Caribbean Regional Drug Control Conference

In October 1998, the United States hosted a conference of Caribbean and U.S. counternarcotics officials in Miami that was largely intended to follow-up on the Santiago Summit's call for increased coordinated action. Over 150 officials from the region attended to discuss demand and supply reduction initiatives and means of strengthening national plans and drug control coordinating bodies in the region. The focus was on developing national strategies then coordinating their implementation throughout the region. The conference's working groups reported that supply reduction efforts would be enhanced if countries improved their internal coordinating mechanisms so that law enforcement information could be exchanged more quickly and efficiently among national agencies and between countries. Conversely, the conference concluded that demand reduction initiatives in such areas as epidemiological research and drug abuse surveys would benefit from "'economies of scale" that result from better external coordination among countries.

Support for UNGASS

The agreements reached at the Santiago Summit provided a strong foundation for advancing many of the region's objectives at the June 8 - 10 UN General Assembly Special Session to Counter Together the World Drug Problem (UNGASS). The countries of the region played a particularly strong role in developing the two UNGASS action plans on precursor chemical controls and the eradication of illicit drug crops and alternative development, and on the declaration on the guiding principles of drug demand reduction. As a result of hard negotiations with the European Commission, the UNGASS precursor chemical action plan calls for pre-export notification for potassium permanganate and acetic anhydride-key chemicals for processing cocaine and heroin respectively.

U.S. Initiatives

In February, President Clinton issued the National Drug Control Strategy for 1999. The strategy's long term goal is to achieve a 50 percent reduction in drug use in the United States by 2008, and it seeks to accomplish this through a balanced approach of demand and supply reduction programs. President Clinton is seeking a $17.8 billion FY 2000 appropriation to support this strategy, an increase of $735 million or 4 percent from the regular FY 1999 appropriation. The budget includes significant funding increases for youth prevention programs, including a media campaign ($86 million total increase); a program to break the cycle of drug use by criminal offenders ($100 million increase); significant expansion in treatment and prevention facilities ($85 million increase); intensified interdiction efforts along the Southwest border ($50 million increase) ; and foreign assistance ($29 million increase). Approximately $22 million of the $29 million foreign assistance increase will go to Latin America. This will bring the total counternarcotics foreign assistance budget up to $265 million of which approximately $230 million is for Latin American and Caribbean programs. This is about an 11 percent increase over the FY 1999 budget for this region.

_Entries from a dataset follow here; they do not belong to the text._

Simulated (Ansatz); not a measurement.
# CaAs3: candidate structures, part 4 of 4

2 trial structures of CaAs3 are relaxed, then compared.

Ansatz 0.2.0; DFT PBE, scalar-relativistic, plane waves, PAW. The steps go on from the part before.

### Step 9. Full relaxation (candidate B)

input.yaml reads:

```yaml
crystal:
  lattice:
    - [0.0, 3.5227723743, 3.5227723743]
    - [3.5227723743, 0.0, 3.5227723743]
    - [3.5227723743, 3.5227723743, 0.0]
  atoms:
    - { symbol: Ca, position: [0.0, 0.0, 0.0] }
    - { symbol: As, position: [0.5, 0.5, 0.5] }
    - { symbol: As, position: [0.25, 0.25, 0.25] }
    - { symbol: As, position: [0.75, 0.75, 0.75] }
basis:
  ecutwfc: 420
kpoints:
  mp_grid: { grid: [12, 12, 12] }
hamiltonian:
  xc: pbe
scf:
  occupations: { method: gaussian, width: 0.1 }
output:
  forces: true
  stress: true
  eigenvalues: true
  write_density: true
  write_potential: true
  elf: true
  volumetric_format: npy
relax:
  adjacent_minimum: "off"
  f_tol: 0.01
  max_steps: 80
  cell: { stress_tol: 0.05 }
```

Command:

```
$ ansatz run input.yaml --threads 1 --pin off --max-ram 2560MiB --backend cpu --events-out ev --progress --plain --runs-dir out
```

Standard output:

In 1998, the United States produced and published,, as an important companion to its strategy, a comprehensive set of performance measures of effectiveness (PME). The PME report breaks the national strategy down into its 5 broad goals, 32 objectives, and 94 performance targets. The 94 targets state precisely the narcotics control accomplishments the United States hopes to achieve over the near and medium terms. The document is a dynamic tool for evaluating the progress of United States' drug control efforts. It is an evaluation and accountability document submitted to the congress, public, other US Government agencies, and any entity who seeks to track and monitor the United States' narcotics control efforts. Through it, success in achieving the goals of the National Drug Control Strategy will be tracked and measured. It will allow policy makers, program managers, and the public to know where the United States stands and where it should be headed with its counterdrug programs.

Outlook

Despite making progress towards a counternarcotics alliance against drugs, and achieving significant recent gains against production, trafficking, and abuse the hemisphere continues to face serious narcotics challenges. Criminals are still making enormous sums of money off of the illicit narcotics trade, enough to inspire them to continue shifting routes, looking for new markets and producing areas, and bribing and intimidating officials into protecting their operations. The shift of coca cultivation into guerrilla-dominated areas of Colombia where heightened security risks complicate implementation of narcotics control programs is one such development. A related development appears to be increased cocaine processing in Peru and Bolivia and possibly more trafficking to Europe and North America through the southern cone of Latin America. Increased seizure statistics and other indicators also suggest there is more overland transit going through Central America, increasing the prospects of greater drug crime activity in these countries.

On balance, however, the trends are moving strongly in our favor. The traffickers are clearly on the defensive as a result of the stronger, more comprehensive, and better balanced and coordinated operations the hemisphere has been able to mount against the threat in recent years. The prospects of accelerating these gains and becoming the model for enhanced counternarcotics cooperation for the rest of the world are great so long as we sustain this focus and commitment.